Doomy feelings of despair aka "depressive realism" are legitimate and justified. We can still talk about the utility of hope as a motivating tool to get people to legislate one way or another in order to manage our slide towards these coming conditions. But that might also contribute to false attitudes of being in control over a situation that we are responsible for but no longer really in control of, if indeed we ever were.
I'll be interested to see what the final episode of the new Cosmos has to say. I remember that in the original it was the big "You know, we really could be this fucked" conclusion, which I thought was remarkably clear eyed of Sagan. Will Tyson go similarly?
― Ned Raggett, Thursday, 17 April 2014 21:25 (twelve years ago)

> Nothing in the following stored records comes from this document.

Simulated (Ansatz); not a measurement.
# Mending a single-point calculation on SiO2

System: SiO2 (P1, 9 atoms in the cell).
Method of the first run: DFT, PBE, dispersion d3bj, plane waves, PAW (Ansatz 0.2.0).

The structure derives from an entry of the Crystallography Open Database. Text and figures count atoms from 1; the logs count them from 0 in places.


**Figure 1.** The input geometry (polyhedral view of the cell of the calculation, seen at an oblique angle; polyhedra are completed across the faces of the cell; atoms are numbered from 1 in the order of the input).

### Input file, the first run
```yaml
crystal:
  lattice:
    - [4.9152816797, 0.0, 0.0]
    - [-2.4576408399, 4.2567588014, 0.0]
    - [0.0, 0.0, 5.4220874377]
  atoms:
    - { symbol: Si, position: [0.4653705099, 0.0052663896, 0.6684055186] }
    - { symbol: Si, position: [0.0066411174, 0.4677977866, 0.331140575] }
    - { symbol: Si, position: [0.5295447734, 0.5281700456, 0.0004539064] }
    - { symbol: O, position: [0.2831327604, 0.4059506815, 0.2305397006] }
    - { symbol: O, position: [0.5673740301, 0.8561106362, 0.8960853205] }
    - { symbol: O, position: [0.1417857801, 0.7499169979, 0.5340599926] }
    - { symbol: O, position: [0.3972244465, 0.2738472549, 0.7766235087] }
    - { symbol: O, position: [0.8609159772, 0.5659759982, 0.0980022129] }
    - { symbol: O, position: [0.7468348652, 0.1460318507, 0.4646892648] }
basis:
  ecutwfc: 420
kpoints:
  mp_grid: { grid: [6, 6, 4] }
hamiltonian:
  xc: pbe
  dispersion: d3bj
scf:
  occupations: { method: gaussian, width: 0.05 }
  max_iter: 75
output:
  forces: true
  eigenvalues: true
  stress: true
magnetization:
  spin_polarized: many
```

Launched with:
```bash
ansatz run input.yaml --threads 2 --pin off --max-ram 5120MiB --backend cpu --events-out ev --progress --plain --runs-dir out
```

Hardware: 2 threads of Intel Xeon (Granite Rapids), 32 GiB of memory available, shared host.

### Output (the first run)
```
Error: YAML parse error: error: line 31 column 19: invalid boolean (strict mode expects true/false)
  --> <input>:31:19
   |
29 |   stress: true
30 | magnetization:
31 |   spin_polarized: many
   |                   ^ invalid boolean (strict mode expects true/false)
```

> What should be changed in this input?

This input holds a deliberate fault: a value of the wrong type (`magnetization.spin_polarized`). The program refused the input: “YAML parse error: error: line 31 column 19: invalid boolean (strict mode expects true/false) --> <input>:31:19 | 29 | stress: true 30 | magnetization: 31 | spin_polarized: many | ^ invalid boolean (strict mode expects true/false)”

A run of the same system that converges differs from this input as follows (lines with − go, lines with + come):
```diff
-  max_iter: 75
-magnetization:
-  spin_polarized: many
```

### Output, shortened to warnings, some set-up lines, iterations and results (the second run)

Yeah, to be honest, the last few books on the subject that I've read have rattled me to the point that I'm genuinely sad for my friends who are parents, because their children are going to inherit a situation that they did not create but which they're going to have to resolve if humanity's going to survive. I'll probably be dead by 2050, but my friend's children will be seeing what happens when our endlessly spiking human population growth, water-use, and energy needs slam into basic limitations on global resources. Perhaps the scariest moment in the Emmott book --which is this:
http://www.amazon.com/Ten-Billion-Vintage-Stephen-Emmott/dp/0345806476/ref=sr_1_1?s=books&ie=UTF8&qid=1397065896&sr=1-1&keywords=ten+billion+by+stephen+emmott
---occurs when he notices that lately a new demographic has started anxiously attending climate change conferences: the military. What is happening is that the writing is on the wall and now people have realized that climate change and scarcity are going to lead to massive refugee populations. Borders are going to be contested as equatorial zones become gradually less and less habitable. The militarization of climate change is likely and a new geopolitics will result (as tundra melts, Russia becomes more of a global grain belt than ever and gets more powerful as a result in these scenarios). The capitalist extraction machine fucked up the world's climate on behalf of a small crew of developed nations. The rest of the world has a rising population and an ever rising desire to live like the completely unsustainable West (look at the rising numbers of cars on this planet- if the cars-to-people ratio that is "normal" for the USA shows up in India and China then you can bet that our climate change situation is going to get much, much worse).
― the tune was space, Thursday, 17 April 2014 21:52 (twelve years ago)
Yeah, it's amazing how the media rarely reports on the insurance industry and pentagon's intense interest in climate change.
― Karl Malone, Thursday, 17 April 2014 21:57 (twelve years ago)
Rather. At some point the penny will drop among the more willfully blind.
― Ned Raggett, Thursday, 17 April 2014 22:02 (twelve years ago)
"ExxonMobil did not grant a request for comment." Indeed.
http://www.climatecentral.org/news/investors-will-oil-coal-companies-will-thrive-in-warming-world-16653
― the tune was space, Thursday, 17 April 2014 22:02 (twelve years ago)
The military has been paying attention to climate change for years...
― J'ai toujours préféré la folie des passions à la sagesse de (Michael White), Thursday, 17 April 2014 22:02 (twelve years ago)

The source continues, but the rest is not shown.